One of these was a pocket calculator. The device itself has been gone for decades, but I’m pretty sure it was a TI SR-50, with an SRP of $149.95. I shopped around for the best price, since $150 was a lot of money back then. However, everybody who sold the SR-50 was selling it for $149.95. I bought it at a camera store downtown, and only a little research told me that it was covered under the Fair Trade laws, meaning that all retailers sold it for the same price, set by the manufacturer. I grumbled a little, but wow! I had a calculator! I gave it no further thought.

Between 1931 and 1975, a significant chunk of retailing in the United States was basically on the agency model. Books, cameras, appliances, some foods, wine and liquors, and certain other things were sold for the price the manufacturer chose. This is one reason prices were often printed right on the goods. Retailer margins were open to discussion, but in a lot of industries, the margin was 40% or pretty close to it. The Fair Trade laws were enacted during the Depression to protect local one-off retailers from being driven out of business by much larger chain stores, during a time of reduced demand and thin profits. How well this worked is disputed, but by 1975 the laws had become so unpopular with the public and so difficult to enforce that they were repealed by an act of Congress.

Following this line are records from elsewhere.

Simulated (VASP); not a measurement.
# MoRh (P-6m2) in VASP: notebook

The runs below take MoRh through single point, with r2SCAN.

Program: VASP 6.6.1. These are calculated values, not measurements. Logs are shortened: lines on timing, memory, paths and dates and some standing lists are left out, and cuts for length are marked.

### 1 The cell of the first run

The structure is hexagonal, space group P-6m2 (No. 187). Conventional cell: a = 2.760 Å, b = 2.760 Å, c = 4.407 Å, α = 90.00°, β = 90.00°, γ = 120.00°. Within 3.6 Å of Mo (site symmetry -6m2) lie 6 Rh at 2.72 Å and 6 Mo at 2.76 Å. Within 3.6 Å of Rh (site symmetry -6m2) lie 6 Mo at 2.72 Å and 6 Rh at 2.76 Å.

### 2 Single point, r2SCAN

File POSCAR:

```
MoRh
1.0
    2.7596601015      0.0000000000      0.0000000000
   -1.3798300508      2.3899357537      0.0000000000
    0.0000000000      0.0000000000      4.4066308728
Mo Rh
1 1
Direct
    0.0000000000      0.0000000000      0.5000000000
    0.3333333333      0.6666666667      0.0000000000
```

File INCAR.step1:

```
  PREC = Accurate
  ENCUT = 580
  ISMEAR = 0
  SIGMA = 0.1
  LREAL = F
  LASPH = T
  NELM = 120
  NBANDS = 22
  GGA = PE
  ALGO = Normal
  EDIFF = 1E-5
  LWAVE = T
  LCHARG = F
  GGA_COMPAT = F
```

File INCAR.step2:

I grant that Fair Trade was not a clear win for the little guys. Some of my readings suggest that the Fair Trade laws accelerated the dominance of retail chains because chain retailers could build bigger stores and shelve a greater variety of goods, even if their prices were the same as prices in smaller, one-off stores. House brands were invented largely to evade the Fair Trade laws, since the retailer was considered the manufacturer for legal purposes and could set prices in stores as desired. This gave another advantage to large chains, since only large chains had the resources to establish house brands.

Fair Trade retailing as I understand it rested on two big assumptions:

  • Manufacturers compete on price.
  • Retailers compete on things like customer service and selection.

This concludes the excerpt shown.